When we booked our tickets to Varanasi everyone told us that it's winter in the north and that it will be cold. I asked the agent how cold and he told me European temperatures. We did get a bit worried because we don't have any suitable clothes. When I checked the forecast online it said it will be around 25C during the day and between 15 and 17C at night. It seems that anything under 35 is cold for Indians. The locals here walk around with winter jackets, hats/earmuffs and scarves - it's really not that bad - a jumper will do.
The journey here was very long and we left on 3 February by sleeper bus (9 hours) to Hyderabad and then took a train from there to Varanasi (28 1/2 hours). We arrived in Varanasi on 5 February. I was really worried about
the night bus as I am not a fan of them and I try to avoid them by all means due to previous experience. This one was acutally quite good. It was a proper sleeper with beds, pillows and blankets and we did get some sleep. The train journey was good. It's long but we never get bored. The night was horrible though because two of the windows near our beds wouldn't shut and it got really cold. Everyone was wrapped up in their blankets trying to shut the windows and trying to sleep. We are still exhausted from the travelling.

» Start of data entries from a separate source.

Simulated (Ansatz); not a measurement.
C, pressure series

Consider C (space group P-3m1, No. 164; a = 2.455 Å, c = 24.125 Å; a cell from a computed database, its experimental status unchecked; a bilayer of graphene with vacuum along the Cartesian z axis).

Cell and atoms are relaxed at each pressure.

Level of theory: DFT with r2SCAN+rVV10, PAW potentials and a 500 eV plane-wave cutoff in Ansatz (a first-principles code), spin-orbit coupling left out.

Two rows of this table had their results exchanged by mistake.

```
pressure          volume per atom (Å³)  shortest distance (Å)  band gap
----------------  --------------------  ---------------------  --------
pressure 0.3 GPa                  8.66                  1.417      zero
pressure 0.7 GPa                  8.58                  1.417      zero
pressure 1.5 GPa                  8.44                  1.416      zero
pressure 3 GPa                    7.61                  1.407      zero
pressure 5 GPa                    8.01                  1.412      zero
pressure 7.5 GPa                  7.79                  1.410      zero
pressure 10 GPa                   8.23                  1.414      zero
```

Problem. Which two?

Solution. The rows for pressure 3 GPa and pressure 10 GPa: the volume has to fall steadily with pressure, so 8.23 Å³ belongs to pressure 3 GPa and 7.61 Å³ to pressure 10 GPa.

We found a lovely room in a guesthouse with a balcony overlooking the Ganges. Exactly what we wanted and it was the first room we looked at. They only have one room and the restaurant that's above it is one of the best in Varanasi. Very handy! And we have wifi!!!!!!
Varanasi is a holy city for the Hindus and people all over India travel here to die and be cremated. The cremations are done at the ghats. The ghats are the stairs leading down to the Ganges. There are two burning ghats - a smaller one
that's near ours and then the big main burning ghat. You have to be prepared to see things you might not want to see. Corpses get burned here 23 hours a day, every day. The people get burned on different levels with the higher casts on the top one and the lowest by the Ganges. They bring the dead down to the ghat, put them in the Ganges for a short while so they are covered in the water and then prepare them to be burned. The wood for this will be weight up on big scales. Some of the corpses are being brought down with their feet and heads not covered so it can be a bit of a shock. It is interesting to see though how openely people deal with the death and the cremations here in Varanasi. Only men are allowed at the cremations because women cry too much (so I was told) and in previous years the women threw themselves onto the fires out of desperation of losing the main breadwinner. The interesting thing is that the family members hardly show any emotions - there is certainly no open crying. Not everyone gets burned. Children, pregnant
women and people who died of snakebites are put in the Ganges straight away. The ashes of all the burnt people also go in the Ganges. People try to make money out of it though. You can watch the procedures but it's very likely that a 'guide' will approach you and ask you to follow him to a place where you are 'allowed' to watch. You will get a little talk and then they ask you to make a donation in US dollars. This donation so they tell you (and the Lonely Planet says the same) goes towards the wood that the family has to buy for the burning. I don't quite believe this. You also shouldn't take any pictures, which is obvious but if you pay 10 Euros then you are allowed. Some of the 'guides' get quite agressive and ask you to move on because you already spent too much time watching or come up with some other made up story. If nothing works then they will try and get you to donate to one of the hospices where the people come to die. If that fails then they'll try the thing about the silk factories. It's pretty sad that people try and make money out of this.
I was glad that I went to the smaller burning that first - it's not as 'commercial' there and I did get some interesting information there without paying. This could be because I had to make a quick exit after realising that the wind started blowing ashes all over us.....
As you can imagine, the Ganges is very polluted but people still bath in it, wash their clothes and brush their teeth. At one place dead people swim around and in the other people use it for washing. It's pretty cross but they believe that because it is a holy river it will wash away a life of sins. Our guesthouse guy offered to wash our clothes but I declined his offer..... I am also avoiding the chai sellers on the river.....better save than sorry.
Once you walk away from the river you get to a maze of alleyways called 'galis'. It's very interesting to walk around them. They are like a bazaar but you don't get hassled like in Egypt or Morocco and you see all sorts of shops. It's very easy to get lost there and you end up walking in circles or in the completely wrong direction.
The first night we decided to go to McDonalds at the IP Mall. We really fancied one - but a McDonalds without beef just isn't right. Anyways, we ask an autorickshaw to take us there and he wanted far too much money so we took a cycle rickshaw. They are clearly not made for western people as we couldn't fit our bums on the seat next to each other. The guy also seemed to struggle quite a lot. We decided to walk back from there as it isn't very far but got hoplessly lost!
Varanasi is very interesting and it was one of the places I really wanted to go and I am very glad we did. It is very dirty though and the smell can get too much at times. You have the usual animals roaming the streets and the ghats and they just pee and poo everywhere but so do the people. I thought that the smell of the burning people must be horrible but you don't smell that at all. They put some powder in so it doesn't smell.
I can highly recommend to everyone who wants to visit India to stop over in Varanasi! Just don't get ripped off!
We are here until 9 February when we will take a train to Delhi for our last 3 days in India.